THERE WAS AN ELECTRIC TIME in Portland when jazz was young, when people came from faraway to experience a world removed from uptight, post-war America. For almost ten years, beginning in mid '40s, Portland cradled one of the most wild, intense music scenes the city has ever seen. Alcohol flowed freely. Shake dancers (strippers), musicians, ventriloquists, comics, dancers, entertainers, and hookers convened upon a territory of about 10 blocks with just as many late-night clubs offering booze, mixed dancing, high-stakes gambling, and some of the best jazz in creation.

In post-WWII Portland, the black community increased from less than 1 percent to tens of thousands, due to rising demand for shipyard labor. Williams Avenue, then a burgeoning neighborhood, became home to most of Portland's black community. Overcrowded but infused with energy, the jazz scene was born. Bob Dietsche, founder of Django records, has made the study of Portland jazz history his life's work. Dietsche is the keeper of many of Portland's jazz secrets. "Portland had what it takes to be a jazz city," declared Dietsche.

"First of all, you had to have a railroad. And a considerable black community, a totally corrupt city hall, illegal gambling and booze, and someone to look after the whole thing."
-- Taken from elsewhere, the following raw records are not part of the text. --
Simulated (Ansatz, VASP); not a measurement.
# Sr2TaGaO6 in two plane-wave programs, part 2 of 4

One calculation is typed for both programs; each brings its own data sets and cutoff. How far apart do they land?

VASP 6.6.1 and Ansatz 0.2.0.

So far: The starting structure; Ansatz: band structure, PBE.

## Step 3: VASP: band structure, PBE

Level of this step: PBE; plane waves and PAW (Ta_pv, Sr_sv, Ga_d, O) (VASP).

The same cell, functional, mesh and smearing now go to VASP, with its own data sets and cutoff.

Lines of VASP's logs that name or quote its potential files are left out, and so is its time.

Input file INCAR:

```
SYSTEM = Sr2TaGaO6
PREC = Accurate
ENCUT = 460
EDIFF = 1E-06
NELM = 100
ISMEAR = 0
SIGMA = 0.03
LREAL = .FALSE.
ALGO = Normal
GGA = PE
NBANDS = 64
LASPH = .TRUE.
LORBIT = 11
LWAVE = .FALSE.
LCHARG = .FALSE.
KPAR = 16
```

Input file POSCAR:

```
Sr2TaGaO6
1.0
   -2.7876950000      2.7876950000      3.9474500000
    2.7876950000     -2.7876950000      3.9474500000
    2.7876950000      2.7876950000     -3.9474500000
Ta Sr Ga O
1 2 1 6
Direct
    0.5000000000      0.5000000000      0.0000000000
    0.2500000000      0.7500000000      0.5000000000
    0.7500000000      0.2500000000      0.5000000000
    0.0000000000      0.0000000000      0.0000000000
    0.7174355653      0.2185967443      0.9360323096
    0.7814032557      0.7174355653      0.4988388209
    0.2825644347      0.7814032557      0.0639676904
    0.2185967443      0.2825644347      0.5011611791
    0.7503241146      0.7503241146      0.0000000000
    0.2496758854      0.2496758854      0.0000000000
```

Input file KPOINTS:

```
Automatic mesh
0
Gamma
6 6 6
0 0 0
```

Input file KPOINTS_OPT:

In no time, Portland reached such status in the Northwest jazz scene that world-class musicians made it a stop on tour. Jazz at the Philharmonic, a touring group from San Francisco with rotating musicians (including a young Thelonious Monk, Louis Armstrong, Coleman Hawkins, Roy Eldridge and Helen Humes), made its virgin pilgrimage to Portland in 1945. They played at the Dude Ranch, the neighborhood hot spot designed after "black cowboy" joints in Texas (most of Portland's black community at the time came from Texas). Billie Holiday was scheduled to play just weeks after the place was shut down, deemed a "public nuisance" by The Oregonian.

Of the neighborhood establishments, only the Dude Ranch building remains today, on the small block dividing NE Broadway and Weidler, across from the Coliseum. It's now home to Multi-Craft Plastics. According to Dietsche, the elaborate hand-carved ceiling of the Dude Ranch can still be seen through spaces in the false ceiling. But the mirrored floor, the dinner balcony, and the raised bandstand are gone.

Jazz in Portland is still strong, but has spread itself thin. There are hundreds of jazz musicians in this town, and just as many young players. But the community is disjointed and the energy is fading, due in part to an aging audience, careless booking agents, a lack of all-ages jazz clubs, and a resulting disinterested younger crowd.

But the magic still happens around town. There's the Mel Brown Trio, Geoff Lee, Andre St. James, Rob Scheps. Portland still has fragments of a "jazz city," in the old sense of the word, where times are fast and music is life and living is easy. And nothin' can stop the heartbeat of a city once mad with jazz.